Upon arrival in Kampala, many refugees lack the basic essentials of life. To help meet these needs, full-time missionaries assembled emergency supply kits for distribution to local branches. The kits contained blankets, cooking pots, rice, sugar, salt, cooking oil, soap, and mosquito nets.

Elder Mehluli Dube, from Zimbabwe, said, “I feel blessed to be able to bring some measure of happiness and comfort to people who have been through so much suffering in their lives.”

Some of the kits will be provided to Musa Ecweru, Uganda’s Minister of State for Disaster Preparedness, for displaced refugees who seek assistance from his office.

“Our good friends, The Church of Jesus Christ of Latter-day Saints, go about quietly, without a lot of publicity, helping the needy people of Uganda,” Minister Ecweru said. “The purpose of humanitarian service is to reduce pain and deliver hope.”

Colombia Aid Blesses Many

The Church teamed up with government officials in the city of Neiva, Colombia, to help those in the nearby town of La Plata who were affected by rainy season storms.

In La Plata, the Church and government representatives distributed clothing for men, women, and children; 300 light mattresses and blankets; and other supplies to those left homeless by the powerful seasonal gales.
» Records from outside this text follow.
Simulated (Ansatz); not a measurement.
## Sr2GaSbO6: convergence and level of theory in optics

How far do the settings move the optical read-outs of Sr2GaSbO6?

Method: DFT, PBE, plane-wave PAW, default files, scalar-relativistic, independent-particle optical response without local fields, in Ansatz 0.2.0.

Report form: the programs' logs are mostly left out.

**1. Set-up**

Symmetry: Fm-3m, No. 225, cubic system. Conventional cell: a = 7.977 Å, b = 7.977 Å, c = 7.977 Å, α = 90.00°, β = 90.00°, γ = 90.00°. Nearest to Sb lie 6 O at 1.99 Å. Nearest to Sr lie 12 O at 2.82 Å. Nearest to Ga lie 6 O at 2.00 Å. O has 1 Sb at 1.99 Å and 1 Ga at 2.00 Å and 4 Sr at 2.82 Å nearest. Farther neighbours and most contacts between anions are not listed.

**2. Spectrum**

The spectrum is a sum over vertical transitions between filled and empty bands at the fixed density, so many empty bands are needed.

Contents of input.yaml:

In addition to providing aid for those affected by the storms, representatives of Church welfare in the South America Northwest Area have worked closely over the past few months with the mayor of Neiva, the capital of the department of Huila, to distribute nearly two dozen wheelchairs to elderly citizens and disabled youth, provide reading glasses to some of the 4,000 elderly residents most in need, and deliver more than 140 bicycles to children living in rural areas who must travel significant distances to attend school.

Welfare manager José Luis Cárdenas and the first lady of Neiva, Sara Peralta (far right), inspect bicycles donated by the Church to help children in rural areas of this part of Colombia get to school.

Photograph by S. Cristobal Garcia Adum


Elder Wickman Honored for Service to Youth

In May 2009 Elder Lance B. Wickman of the Seventy joined 10 others receiving the Boy Scouts of America’s highest honor for extraordinary service to the nation’s youth, the Silver Buffalo Award.

The Boy Scouts of America (BSA) serves more than four million young people between the ages of 7 and 20 throughout the United States and its territories.

Elder Wickman has been affiliated with Scouting for more than six decades. He earned the Eagle Scout Award and has served in various leadership positions. He previously received the Silver Beaver Award, also for distinguished service to young people.

Much of his effort in Scouting has been spent strengthening the BSA’s relationship with the Church.

“Lance has dedicated his life to serving young people through the Boy Scouts at both the local and national levels,” said Robert Mazzuca, Chief Scout Executive of the Boy Scouts of America. “The Silver Buffalo Award recognizes the immeasurable impact he has made on generations of young people in Utah.”

Sister Answers Call to Action

After listening to the April 2006 general conference, Lenna Jacobson of the Logan 13th Ward, Logan Utah South Stake, felt she needed to do more to serve others. She was 87 years old when she began an effort that has touched perhaps 1,000 lives.

During the conference, Presiding Bishop H. David Burton had spoken of the Latter-day Saints’ commitment to serve their fellow man after disasters.

“This modern-day humanitarian effort is a wonderful manifestation of the charity that burns within the souls of those whose hearts are tender and whose hands are ready to help,” he said. “This selfless service truly demonstrates the pure love of Christ” (“Tender Hearts and Helping Hands,” Liahona and Ensign, May 2009, 6).

With the help of Jeanette Hobbs, the Relief Society president of the Logan 13th Ward, Sister Jacobson began a ward quilt-making project. Three years later, more than 1,000 quilts have been tied and donated to Humanitarian Services.

Bishop Burton, bringing words of love and appreciation from President Thomas S. Monson as well as his own heartfelt thanks, helped tie the 1,000th quilt.